The right rainmaker

In today’s competitive legal environment, ‘buying in’ talent and the client portfolio which goes with it can seem very attractive.  Law firms are sometimes dazzled by experienced professionals with guaranteed fees, a recognised ability to win work and build great client relationships.  These ‘rainmakers’ seem to be the answer to many a law firm’s growth plans.

Working with law firms over the last 15 years, we have seen this work very well.  The rainmaker concerned has literally hit the ground running.  They have brought with them great clients and great fees.  Over time, these firms have been able to draw on the rainmaker’s invaluable experience to develop others’ success in the firm.

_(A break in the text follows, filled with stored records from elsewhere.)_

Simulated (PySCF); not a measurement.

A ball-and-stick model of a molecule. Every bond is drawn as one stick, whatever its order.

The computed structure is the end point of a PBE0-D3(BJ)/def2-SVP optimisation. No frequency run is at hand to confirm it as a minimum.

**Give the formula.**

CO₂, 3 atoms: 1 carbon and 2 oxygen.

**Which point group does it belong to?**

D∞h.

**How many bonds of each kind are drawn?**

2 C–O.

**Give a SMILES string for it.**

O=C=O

There are a small number of cases, however, where this isn’t the case.  Sometimes in being successful, headhunted and paid handsomely to join a competitor, the rainmaker can sometimes display certain undesirable behaviours.  In time, these can become disruptive and work detrimentally to the firm’s business growth plans.

Prima donna rainmakers
The ‘prima donna’ tendencies that these small number of rainmakers display can be very damaging to the recruiting firm.  Without proper leadership, the relationship between the firm and this type of rainmaker becomes strained.

On the firm’s part, these individuals seem difficult to manage as they challenge the firm’s way of doing things. Many in the firm find them irritating, intimidating and lacking subtlety in communication.  They are viewed as self-centred and too independent to work in teams. From the rainmaker’s perspective, they just want to concentrate on being highly talented individuals, loved by their clients from whom they generate significant profitable fees.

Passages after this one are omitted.